Re: [Maria-developers] 5365db70cb8: Improve update handler (long unique keys on blobs)

16 Mar 2020

Hi!

<cut>
...
I mean, you have tests, both with PERIOD, but one in the main suite, the
other in the versioning suite. While they both should be in the period
suite. Here, your test from the main/long_unique.test:
...
+CREATE OR REPLACE TABLE t1 (a INT, b BLOB, s DATE, e DATE, PERIOD FOR app(s,e), UNIQUE(b)) ENGINE=MyISAM PARTITION BY HASH(a) PARTITIONS 2;
+INSERT INTO t1 VALUES (1,'foo','2022-01-01', '2025-01-01');
+--error ER_DUP_ENTRY
+DELETE FROM t1 FOR PORTION OF app FROM '2023-01-01' TO '2024-01-01';
+DROP TABLE t1;
Your test from the suite/versioning/t/long_unique.test:
+CREATE TABLE t1 (f VARCHAR(4096), s DATE, e DATE, PERIOD FOR app(s,e), UNIQUE(f)) ENGINE=MyISAM;
+INSERT INTO t1 VALUES ('foo', '2023-08-30', '2025-07-09'),('bar', '2021-01-01', '2021-12-31');
+DELETE FROM t1 FOR PORTION OF app FROM '2023-08-29' TO '2025-07-01';
+DROP TABLE t1;
The above are actual different, indendent tests not related to each other.
But I agree that they are both related to period.

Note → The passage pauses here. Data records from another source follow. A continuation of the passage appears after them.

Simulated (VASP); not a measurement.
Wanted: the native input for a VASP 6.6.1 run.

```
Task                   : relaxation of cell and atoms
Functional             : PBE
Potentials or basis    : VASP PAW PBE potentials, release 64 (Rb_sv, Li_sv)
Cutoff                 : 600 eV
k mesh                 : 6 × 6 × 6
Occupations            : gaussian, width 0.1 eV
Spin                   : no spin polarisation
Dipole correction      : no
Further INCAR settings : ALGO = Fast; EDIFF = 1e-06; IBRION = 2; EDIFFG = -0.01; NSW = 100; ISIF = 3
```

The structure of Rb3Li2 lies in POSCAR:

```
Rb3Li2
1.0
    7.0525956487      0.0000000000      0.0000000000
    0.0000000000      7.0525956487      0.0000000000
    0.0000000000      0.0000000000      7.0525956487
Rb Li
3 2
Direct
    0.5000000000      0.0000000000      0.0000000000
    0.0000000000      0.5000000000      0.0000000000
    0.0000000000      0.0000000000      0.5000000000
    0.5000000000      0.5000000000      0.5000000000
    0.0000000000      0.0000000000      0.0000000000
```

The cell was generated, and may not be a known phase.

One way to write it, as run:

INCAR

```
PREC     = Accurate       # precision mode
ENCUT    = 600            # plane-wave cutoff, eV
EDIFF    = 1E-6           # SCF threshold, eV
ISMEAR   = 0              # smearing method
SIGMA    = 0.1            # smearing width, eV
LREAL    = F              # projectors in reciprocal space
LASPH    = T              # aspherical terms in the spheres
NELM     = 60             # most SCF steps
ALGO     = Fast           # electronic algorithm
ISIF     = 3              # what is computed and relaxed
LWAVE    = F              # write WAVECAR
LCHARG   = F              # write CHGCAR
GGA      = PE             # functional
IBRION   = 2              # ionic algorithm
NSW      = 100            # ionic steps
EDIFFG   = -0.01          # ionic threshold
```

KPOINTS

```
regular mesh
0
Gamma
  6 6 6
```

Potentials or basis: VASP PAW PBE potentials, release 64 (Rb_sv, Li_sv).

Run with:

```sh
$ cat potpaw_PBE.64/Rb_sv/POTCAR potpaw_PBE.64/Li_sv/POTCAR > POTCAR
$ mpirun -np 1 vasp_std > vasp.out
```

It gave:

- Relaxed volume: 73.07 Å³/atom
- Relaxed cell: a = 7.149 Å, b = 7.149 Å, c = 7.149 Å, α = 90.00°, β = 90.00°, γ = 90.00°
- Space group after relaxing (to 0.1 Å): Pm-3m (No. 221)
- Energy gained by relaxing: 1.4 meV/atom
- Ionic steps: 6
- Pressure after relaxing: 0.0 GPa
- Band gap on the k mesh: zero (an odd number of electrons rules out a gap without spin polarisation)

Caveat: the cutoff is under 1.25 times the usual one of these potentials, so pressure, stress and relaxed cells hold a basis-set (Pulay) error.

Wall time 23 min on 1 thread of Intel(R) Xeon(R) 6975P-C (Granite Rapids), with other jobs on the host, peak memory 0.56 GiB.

I will move the PERIOD test from
main/long_unique.test
and
suite/versioning/t/long_unique.test
to
suite/period/t/long_unique.test

Sorry, I got confused about the suggestion with moving whole test files.
...
...
...
...

diff --git a/sql/ha_partition.cc b/sql/ha_partition.cc
index 73191907aac..c7e61864366 100644
--- a/sql/ha_partition.cc
+++ b/sql/ha_partition.cc
@@ -4340,6 +4339,10 @@ int ha_partition::write_row(const uchar * buf)
   }
   m_last_part= part_id;
   DBUG_PRINT("info", ("Insert in partition %u", part_id));
+  if (table->s->long_unique_table &&
+      m_file[part_id]->update_handler == m_file[part_id] && inited == RND)
+    m_file[part_id]->prepare_for_insert(0);
This looks quite incomprehensible. If the table has a long unique key
and the update_handler is the handler itself you _prepare for insert_ ???
This is basically the original code we had in handler::write_row.
We have to have this in this place as we don't want to call
handler->prepare_for_insert() for all partitions, only those
that where really used.
I mean not the condition, but the "prepare_for_insert" method name that
you've introduced, it didn't exist in the original code.
If the name would've been, say, "prepare_update_handler" or
"prepare_long_unique_handler" then the code would've looked fine and I
wouldn't have asked.
...
...
if it's an insert it should've been prepared earlier, like, normally for
an insert, and it don't have to do anything with long uniques.
See above. The above is to avoid creating new handlers when we don't need
them!  If you have 100 partitions, you really don't want to create 100 cloned
table handlers.
Of course. I just mean the method name. If it is "preparing for insert"
as the name suggests, one could've expected it to be done earlier. I'm
saying, the name should not suggest it's a preparation for an insert,
call it, for example, "prepare_update_handler"
See my comments. It's not only intended for update handler, so I prefer
to keep the current name as that will be more future proof.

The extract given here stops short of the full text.